The Republican Party has sanctioned nine debates for its condensed 2016 primary season. The first one, hosted by Fox News and Facebook in Cleveland, will be held on Aug. 6. Only the top 10 candidates, determined by who has the highest averages of the five most recent credible national polls, will get a spot. CNN, which is hosting a second debate in September, will use a similar approach.
Given the fickleness of national polling at this stage in the race, and the number of Republicans consistently clustered below 5 percent, at least half of the GOP contenders are on the debate bubble, fighting for the final two Fox News primetime spots. If held today, it appears that Kasich _ a two-term sitting governor and former chairman of the House Budget Committee when he was a nine-term U.S. congressman _ would be forced to watch the Fox News/Facebook debate in his home state from the audience.
Other candidates (and their supporting super-PACs) have already started plotting media strategies to secure those coveted wildcard positions. But Kasich, who hasn't polled better than 3 percent in a national poll this year, may be best positioned for the final stretch. If the timing of his presidential announcement gives him even a modest bounce in the polls in the coming weeks, as it did for other Republicans this year, Kasich could leapfrog over his fellow candidates and onto the debate stage. Whether intentional or not, there are benefits to being fashionably late to a presidential race.
"It's a very complicated thing, but what's striking is that almost everybody got at least a little discernible rise after the announcement," says Charles Franklin, director of polling at Marquette University, who has looked at how campaign announcements have moved national polls. "You get your moment, but it tends to be pretty ephemeral."
Like other candidates, Kasich is doing everything he can to make his moment count. On Sunday afternoon, New Day for America, a group supporting Kasich's upcoming presidential bid, released a five-minute short film about the governor's life and what, his team maintains, makes him unique from anyone else in the race. The film is part of New Day's seven-figure media buy that Bloomberg Politics reported earlier this month.

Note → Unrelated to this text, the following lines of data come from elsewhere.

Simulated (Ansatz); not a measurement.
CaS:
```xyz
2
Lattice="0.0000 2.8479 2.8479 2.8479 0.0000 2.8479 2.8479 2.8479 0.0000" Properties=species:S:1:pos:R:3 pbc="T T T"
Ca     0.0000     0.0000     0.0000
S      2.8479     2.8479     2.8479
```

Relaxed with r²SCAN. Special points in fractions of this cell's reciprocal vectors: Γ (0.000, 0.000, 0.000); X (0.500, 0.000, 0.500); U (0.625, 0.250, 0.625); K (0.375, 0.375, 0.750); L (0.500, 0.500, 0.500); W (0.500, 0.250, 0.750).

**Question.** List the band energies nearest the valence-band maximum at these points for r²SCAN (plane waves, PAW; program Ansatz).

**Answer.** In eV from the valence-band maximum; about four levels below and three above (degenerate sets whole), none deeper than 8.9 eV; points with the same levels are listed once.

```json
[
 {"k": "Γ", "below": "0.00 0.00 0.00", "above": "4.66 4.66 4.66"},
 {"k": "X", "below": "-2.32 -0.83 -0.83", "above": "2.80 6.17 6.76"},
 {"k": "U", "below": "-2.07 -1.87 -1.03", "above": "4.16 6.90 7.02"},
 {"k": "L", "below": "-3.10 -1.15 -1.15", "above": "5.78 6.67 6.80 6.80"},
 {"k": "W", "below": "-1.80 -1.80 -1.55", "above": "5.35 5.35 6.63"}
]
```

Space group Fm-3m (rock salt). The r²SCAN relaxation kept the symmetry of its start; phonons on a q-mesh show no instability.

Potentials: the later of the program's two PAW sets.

Kasich will tape interviews with Fox News' Sean Hannity and ABC's George Stephanopoulos after his announcement on Tuesday, according to a person with knowledge of Kasich's rollout plan. Kasich will then make three-day swing through New Hampshire, stop in South Carolina and Iowa on Friday, and visit Michigan on Saturday, where he will tape an interview with NBC's "Meet the Press."
Turning all this activity into polling movement will be the challenge. The size of an announcement bounce _ those crucial few weeks after candidates declare their candidacy in front of large crowds, tour early states, and milk all the free media attention they can _ can vary dramatically. Those that already have high name recognition typically get more coverage, causing a higher bounce. Lesser-known contenders are lucky to pick up a handful of percentage points _ a brief boost in the nation's collective consciousness _ which dissipates almost immediately, if a bounce materializes at all.
A Bloomberg Politics analysis of the kinds of national polls Fox News and CNN will use shows that Ted Cruz, the first Republican to jump into the race this year, got an 8 percentage point bump after declaring his candidacy on March 23. Neurosurgeon Ben Carson saw a 6-point bounce in his national polling after joining the race. Mike Huckabee and Rick Santorum temporarily climbed 5 percentage points. Marco Rubio jumped 10 points. Already, Scott Walker has seen about a 7-point hike in national polls since he made his official campaign announcement announced last week _ an impressive feat considering he was fighting for attention with news of a nuclear deal with Iran and oxygen-sucking antics of Donald Trump, who has been dominating political news cycles for weeks.
Before Trump announced, he was polling nationally around 2 percent. Now Trump leads the Republican field with 18 percent in the most recent Fox News poll. The only other candidate who has come close to seeing that kind of double-digit spike was Jeb Bush, who jumped 13 points after his mid-June campaign announcement.
Any of these would be more than enough for Kasich, whose bounce could peak around the same time as the Aug. 4 polling deadline for the Fox debate. As it currently stands, he would need about a three-point increase to beat candidates like New Jersey Gov. Chris Christie or former Texas Gov. Rick Perry, two Republicans who currently appear likely to make it into the first debate based on Fox's criteria. Others in close range are former Pennsylvania Sen. Rick Santorum, South Carolina Sen. Lindsey Graham, businesswoman Carly Fiorina, Louisiana Gov. Bobby Jindal and former New York Gov. George Pataki.
Not every candidate has been fortunate enough to see a statistically significant announcement bounce. While Kentucky Sen. Rand Paul's numbers have been constantly strong (he is at no risk of losing a debate spot), he received only a 2- percentage-point increase after his April entry. Perry, Graham, Fiorina and Pataki all saw between 1 and 2 percentage point bumps. Jindal and Christie got none at all.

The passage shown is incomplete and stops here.